Despite the increase in the debt the past seven years, interest costs actually have dropped, to about $200 billion a year, because interest rates have fallen so much during the economic slowdown. But if interest rates go up again, interest expense will soar.
“This rising debt is a hidden domestic enemy, robbing our cities and states of critical investments in infrastructure like bridges, ports and levees; robbing our families and our children of critical investments in education and health-care reform; robbing our seniors of the retirement and health security they have counted on.
“Every dollar we pay in interest is a dollar that is not going to investment in America’s priorities. Instead, interest payments are a significant tax on all Americans — a debt tax that Washington doesn’t want to talk about. If Washington were serious about honest tax relief in this country, we would see an effort to reduce our national debt by returning to responsible fiscal policies.”
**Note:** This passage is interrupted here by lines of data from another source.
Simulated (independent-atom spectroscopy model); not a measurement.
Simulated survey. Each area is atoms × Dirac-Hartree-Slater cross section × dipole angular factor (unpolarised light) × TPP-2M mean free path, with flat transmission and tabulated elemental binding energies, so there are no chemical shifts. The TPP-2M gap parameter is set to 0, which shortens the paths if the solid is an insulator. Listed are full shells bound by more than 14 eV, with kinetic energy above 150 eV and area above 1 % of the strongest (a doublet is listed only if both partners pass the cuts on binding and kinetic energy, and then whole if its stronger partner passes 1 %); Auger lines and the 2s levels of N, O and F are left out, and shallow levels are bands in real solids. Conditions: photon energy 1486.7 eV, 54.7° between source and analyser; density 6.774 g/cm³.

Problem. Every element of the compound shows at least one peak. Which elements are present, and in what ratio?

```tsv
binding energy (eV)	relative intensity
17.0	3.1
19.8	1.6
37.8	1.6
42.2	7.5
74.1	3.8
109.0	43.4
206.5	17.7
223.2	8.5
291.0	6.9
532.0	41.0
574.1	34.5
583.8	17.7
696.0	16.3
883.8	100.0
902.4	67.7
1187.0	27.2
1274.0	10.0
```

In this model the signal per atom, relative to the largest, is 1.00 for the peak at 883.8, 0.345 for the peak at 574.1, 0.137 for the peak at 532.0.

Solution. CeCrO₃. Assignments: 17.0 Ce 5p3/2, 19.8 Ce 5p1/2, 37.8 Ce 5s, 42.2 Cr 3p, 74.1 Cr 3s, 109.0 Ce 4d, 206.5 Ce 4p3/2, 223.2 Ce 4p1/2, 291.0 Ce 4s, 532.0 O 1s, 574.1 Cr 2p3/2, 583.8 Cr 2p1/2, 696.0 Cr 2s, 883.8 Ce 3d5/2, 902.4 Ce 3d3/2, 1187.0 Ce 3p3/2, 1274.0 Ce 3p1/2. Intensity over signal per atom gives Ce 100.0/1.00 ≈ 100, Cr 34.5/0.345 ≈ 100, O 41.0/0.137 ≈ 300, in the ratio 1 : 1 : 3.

“But we are not doing that. Despite repeated efforts by Senators Conrad and Feingold, the Senate continues to reject a return to the commonsense pay-go rules that used to apply. Previously, pay-go rules applied both to increases in mandatory spending and to tax cuts. The Senate had to abide by the commonsense budgeting principle of balancing expenses and revenues.
“Unfortunately, the principle was abandoned, and now the demands of budget discipline apply only to spending. As a result, tax breaks have not been paid for by reductions in Federal spending, and thus the only way to pay for them has been to increase our deficit to historically high levels and borrow more and more money. Now we have to pay for those tax breaks plus the cost of borrowing for them. Instead of reducing the deficit, as some people claimed, the fiscal policies of this administration and its allies in Congress will add more than $600 million in debt for each of the next five years. That is why I will once again co-sponsor the pay-go amendment and continue to hope that my colleagues will return to a smart rule that has worked in the past and can work again.”
The rules were restored in 2010.
“Our debt also matters internationally. My friend, the ranking member of the Senate Budget Committee, likes to remind us that it took 42 presidents 224 years to run up only $1 trillion of foreign-held debt. This administration did more than that in just five years.”
This is also similar to another line used by Romney against Obama during the 2012 campaign.
“Now, there is nothing wrong with borrowing from foreign countries. But we must remember that the more we depend on foreign nations to lend us money, the more our economic security is tied to the whims of foreign leaders whose interests might not be aligned with ours.
“Increasing America’s debt weakens us domestically and internationally. Leadership means that ‘the buck stops here.’ Instead, Washington is shifting the burden of bad choices today onto the backs of our children and grandchildren. America has a debt problem and a failure of leadership. Americans deserve better. I therefore intend to oppose the effort to increase America’s debt limit.”
Reading the speech seven years later, Obama is correct that it was a political vote. He never really explains what he would do differently or how he would provide leadership on reducing the deficit. He just decries the rising debt, though he hints at possibly supporting tax increases, since he complains that tax cuts have been deficit-financed.
After Obama finished speaking, Sen. Charles Grassley (R-Iowa) rose to rebut his comments.
“Mr. President, I urge my colleagues to vote in favor of final passage. Raising the debt limit is necessary to preserve the full faith and credit of the U.S. government.
“We cannot as a Congress pass spending bills and tax bills and then refuse to pay our bills. Refusing to raise the debt limit is like refusing to pay your credit card bill — after you’ve used your credit card.
“The time to control the deficits and debt is when we are voting on the spending bills and the tax bills that create it. Raising the debt limit is about meeting the obligations we have already incurred. We must meet our obligations. Vote for this bill.”
Here, Grassley has found his inner President Obama. The increase in the debt limit passed on a vote of 52 to 48, with a handful of Republicans joining all Democrats (including then-Senators Joe Biden and Hillary Rodham Clinton) in opposition. (Grassley has no great record on the debt ceiling, generally voting for increases when Bush was president and against them when Obama was president.)
The Pinocchio Test
This is why many Americans hate politics.
The young senator from Illinois presumably did not want to buck the rest of his party establishment in voting for increasing the debt limit — not when there were just enough Republicans willing to support a president from their own party. But Obama would be on much more solid ground today if he had given a speech back in 2006 that sounded more like his news conference in 2013.
For making an argument that the president now decries as politics, he earns the upside-down Pinocchio, signifying a major-league flip-flop. (We have rarely given this ruling, but are eager for other examples from readers.)